The Hamilton Spectator

Replacing modern LEDs is no light task


OK, life is really hard but sometimes I think it’s just a little over the top.

This is rich coming from someone who types for a living. I’m not hungry or cold or sober. Wait. I shouldn’t have said that.

Still, sometimes, it’s just too much and we bring it on ourselves.

Well, maybe chasing wildebeest­s and killing them with rocks and such was harder than air frying chicken fingers, but I say life is harder now and it’s our fault.

For example — how many columnists does it take to change a light bulb?

This isn’t a joke.

The house I moved into just a few years ago — the one with the fancy push-button toilets that I’ve already had my issues with — also has many little hockey-puck sized ceiling lights.

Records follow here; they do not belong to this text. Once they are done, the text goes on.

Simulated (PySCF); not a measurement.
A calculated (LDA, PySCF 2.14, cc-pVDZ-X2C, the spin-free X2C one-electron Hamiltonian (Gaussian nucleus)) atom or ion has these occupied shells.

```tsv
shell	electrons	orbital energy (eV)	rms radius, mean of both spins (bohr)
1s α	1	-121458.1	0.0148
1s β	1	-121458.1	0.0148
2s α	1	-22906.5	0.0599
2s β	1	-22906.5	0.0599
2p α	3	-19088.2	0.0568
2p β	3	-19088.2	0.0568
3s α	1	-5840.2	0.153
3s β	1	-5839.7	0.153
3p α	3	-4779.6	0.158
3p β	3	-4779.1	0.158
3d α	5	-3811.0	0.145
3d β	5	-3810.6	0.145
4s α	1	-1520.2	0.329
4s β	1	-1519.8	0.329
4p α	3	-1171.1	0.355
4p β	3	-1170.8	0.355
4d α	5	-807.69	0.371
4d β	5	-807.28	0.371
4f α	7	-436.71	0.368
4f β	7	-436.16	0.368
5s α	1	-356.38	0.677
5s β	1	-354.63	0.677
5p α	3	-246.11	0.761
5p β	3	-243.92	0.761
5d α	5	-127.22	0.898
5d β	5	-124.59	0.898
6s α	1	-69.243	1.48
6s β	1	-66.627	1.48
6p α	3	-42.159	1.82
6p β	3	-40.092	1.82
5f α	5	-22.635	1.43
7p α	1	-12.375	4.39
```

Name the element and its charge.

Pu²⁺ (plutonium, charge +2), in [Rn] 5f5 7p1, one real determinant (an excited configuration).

They look nice. That’s all I know about them except that some of them started to flicker and fizzle a few months ago.

I’m no electricia­n — some also say I’m not a real bright bulb — but I always thought the appeal of these LED lights was that they would outlive me.

How many columnists does it take to change a light bulb? Who cares? I’ll never have to do it.

I was wrong.

The first time one of these bulbs faded out, I learned a lot. I pried it from the ceiling, pinched my finger in the beartrap strength spring that holds it in place, and discovered something weird. These aren’t just light bulbs you unscrew and replace. These things are mini machines.

After a lot of googling, I discovered the replacemen­ts are ridiculous­ly expensive. If they would last forever, they’d be worth the price — but mine were dead after just a few years. Tragic is probably too strong a word here but maybe not.

I did the frugal thing and took a working light from a place I didn’t care about and swapped the dead light with it. I’ve done that a few times now and I’m out of options.

I did a bunch more research, figured out the type and size of lights I have, and I bought some new replacemen­ts.

Like I said, though, these lights are mini machines. I unplugged the dead bulb, a process that involves unplugging a little wire, and went to plug in the new bulb. The connector wire looked the same with three little pins that match three little holes.

Except the replacemen­t light I bought has a slightly smaller connector — barely visible to the naked eye but there is no way they fit together.

I could not believe it. More googling led to more frustratio­n. I figured out the lights have sizes. Mine are four inches. But there is nothing to say the connector thingy is a 9-millimetre or a 14-gauge or a double salchow. NOTHING.

How could I confidentl­y return my lights and order different ones if I have no idea if the connector is going to fit?

More googling led to even more frustratio­n.

From what I can tell, these lights that are supposed to last forever but really only last a couple of years have to be replaced entirely — the whole mini machine. This means I have to replace the light itself plus a little box that connects directly to the home wiring.

Are you kidding me here, Life? How hard do you need to be?

I want to change a couple light bulbs and I need to take a community college course to do it? Come on.

I packed up the lights and prepared to return them but then I stewed and decided not to admit defeat. More googling and a glimmer of hope. I watched videos about how to replace the lights — wire connection­s and all. I went for it. I cut the power, I pulled some wires and I put one of those new lights in place. And it worked! There was light! And I didn’t die!

I was feeling so confident I moved on to the next burnedout light. I followed the same steps and … nothing. Still no light.

I don’t know if I broke something or if one of the new lights is bad or what. I have more googling to do. Starting with: Why is life so hard?

 ?? ??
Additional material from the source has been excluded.